Fanny Lye Deliver’d by Thomas Clay is a provocative, transgressive story of political, religious and sexual liberation in Puritan times showcasing a powerful performance by Maxine Peake.
Morality Playby Alexa Dalby
Fanny Lye Deliver’d
CAUTION: Here be spoilers
It’s post-Civil War, Puritan England in 1657. Post-English Revolution, the country is still riven with political and religious ferment. Popular movements of dissenters who are rebelling against the oppression of the new republic scandalise ordinary folk with their presumed licentiousness.
The film starts as a naked couple flee though the muddy fields and desperately seek refuge on an isolated Shropshire farm. They are discovered hiding when the God-fearing family returns from church. Charismatic Thomas (Freddie Fox) and emancipated Rebecca (Tanya Reynolds in her film debut) claim to have been beaten and robbed of all their possessions on the road but they are not, it transpires, what they claimed to be.

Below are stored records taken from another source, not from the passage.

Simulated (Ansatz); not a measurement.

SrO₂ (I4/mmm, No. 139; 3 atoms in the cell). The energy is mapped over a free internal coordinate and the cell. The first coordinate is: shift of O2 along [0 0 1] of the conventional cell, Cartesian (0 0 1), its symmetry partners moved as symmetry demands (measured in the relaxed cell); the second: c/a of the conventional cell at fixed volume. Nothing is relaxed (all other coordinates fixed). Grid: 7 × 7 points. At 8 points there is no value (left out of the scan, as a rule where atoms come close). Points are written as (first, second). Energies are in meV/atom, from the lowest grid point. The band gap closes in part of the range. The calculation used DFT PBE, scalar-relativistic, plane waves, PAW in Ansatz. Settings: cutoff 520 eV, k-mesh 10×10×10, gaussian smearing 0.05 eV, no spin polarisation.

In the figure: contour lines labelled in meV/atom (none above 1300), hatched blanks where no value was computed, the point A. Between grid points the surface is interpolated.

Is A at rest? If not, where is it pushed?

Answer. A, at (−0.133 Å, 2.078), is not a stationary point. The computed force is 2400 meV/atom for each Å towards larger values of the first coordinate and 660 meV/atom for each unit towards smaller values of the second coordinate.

Maxine Peake is matronly Fanny Lye, the down-trodden wife of John Lye (Charles Dance), a former captain in Cromwell’s army, now the owner of this farm. Lye is a religious, misogynistic, bullying martinet typical of the times: he teaches their obedient young son Arthur (Zak Adams) that, as a man, he must never let a woman get the better of him. In a layered performance, Peake, though outwardly submissive, subtly through glances and almost imperceptible physical movements hints that there may be more beneath the surface of her sober garb than meets the eye.
Their Christian duty compels the Lyes to take the couple in and care for them. Soon they are helping around the farm. But the sudden arrival of an unexpected visitor forces Thomas and Rebecca to reveal who they really are. The action they take sets in motion a chain of events and ideas that turn the narrow, confined world of the family upside down: there’s blasphemy, hallucinogenic drugs, sex and extreme violence. The results are beyond the imagining of any of them. As Rebecca warns us in her voiceover at the beginning, Fanny’s life is changed forever. Director/screenwriter Thomas Clay describes it as a ‘Puritan Western’.
It’s a female liberation story that chimes with that of abolitionist activist Harriet Tubman in Harriet, another film premiering at the BFI London Film Festival. Fanny and Harriet are both women who find untappd resources of strength within themselves that they did not know they had, who transcend the conventional roles society assigned to them and find a new direction in their lives that inspires others.
Another thing makes Fanny Lye Deliver’d so fascinating is its detailed, authentic recreation of the period – its look, language and manners. Great pains has been taken to do so: the farmhouse was built using the traditional materials of wattle and daub, beams and thatch and the atmospheric music is played on the instruments of the time. The end credits reveal what happened next and the tune that plays over them confirms how subversive that outcome was. It’s a film to be savoured.
Fanny Lye Deliver’d had its World Premiere at the BFI London Film Festival on 10 and 11 October 2019. Don’t miss it when it’s released in cinemas.